Wednesday, February 17, 2010

What You Can Learn From: Sumo



When faced with the insurmountable, be daring. Even fat men fall.

Sunday, February 7, 2010

The Benefits of Regret: Minor, Major, and Euphoric.

Regret is one of the most cloying, self-wounding sensations a person can experience. It can also be, if viewed with proper perspective, the most useful mechanism to achieve what you wish to achieve. I shall outline the benefits in three forms: Minor, Major, and Euphoric.

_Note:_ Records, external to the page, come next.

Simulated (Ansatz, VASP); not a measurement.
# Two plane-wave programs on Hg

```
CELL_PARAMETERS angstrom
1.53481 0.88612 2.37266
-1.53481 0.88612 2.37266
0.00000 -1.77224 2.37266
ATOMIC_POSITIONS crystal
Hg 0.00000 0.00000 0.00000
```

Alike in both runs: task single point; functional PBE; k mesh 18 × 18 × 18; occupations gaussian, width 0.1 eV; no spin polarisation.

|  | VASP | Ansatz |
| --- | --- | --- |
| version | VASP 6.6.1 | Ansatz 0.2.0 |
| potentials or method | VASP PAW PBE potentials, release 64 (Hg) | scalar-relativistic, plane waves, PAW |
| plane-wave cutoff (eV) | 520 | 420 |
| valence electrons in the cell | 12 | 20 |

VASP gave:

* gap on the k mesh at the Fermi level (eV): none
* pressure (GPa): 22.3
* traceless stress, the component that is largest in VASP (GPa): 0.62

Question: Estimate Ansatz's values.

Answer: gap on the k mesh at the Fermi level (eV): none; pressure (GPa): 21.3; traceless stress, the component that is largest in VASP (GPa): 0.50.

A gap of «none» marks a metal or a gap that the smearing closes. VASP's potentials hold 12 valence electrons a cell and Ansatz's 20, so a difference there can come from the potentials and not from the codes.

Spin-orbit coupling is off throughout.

Regret lends you the experience and capacity to modify and improve your behaviour when faced with a scenario you regretted your actions upon before. This is because, in essence, regret is not hopeless - in order for it to be regret, in order for it to sting, there needs to be the sense that we could have done better. If someone unexpectedly shoots us and we fail to dodge the bullet, we do not regret this lack of skill because it is beyond our hypothetical means. However if someone throws a water balloon at us and we fail to dodge it we are afforded some measure of regret, as we have the notion that what transpired was avoidable. If viewed in this way, and then applied to a future hypothetical scenario, regret has the chance to metamorphose from a stolid, dour, emotional caterpillar to an optimistic butterfly. You didn't act within your capacity, it says, but you can. At it worst, you get stuck on the first part of that sentence. At its best, you discover the second.

Minor Benefit

In a sentence: you do the same thing better.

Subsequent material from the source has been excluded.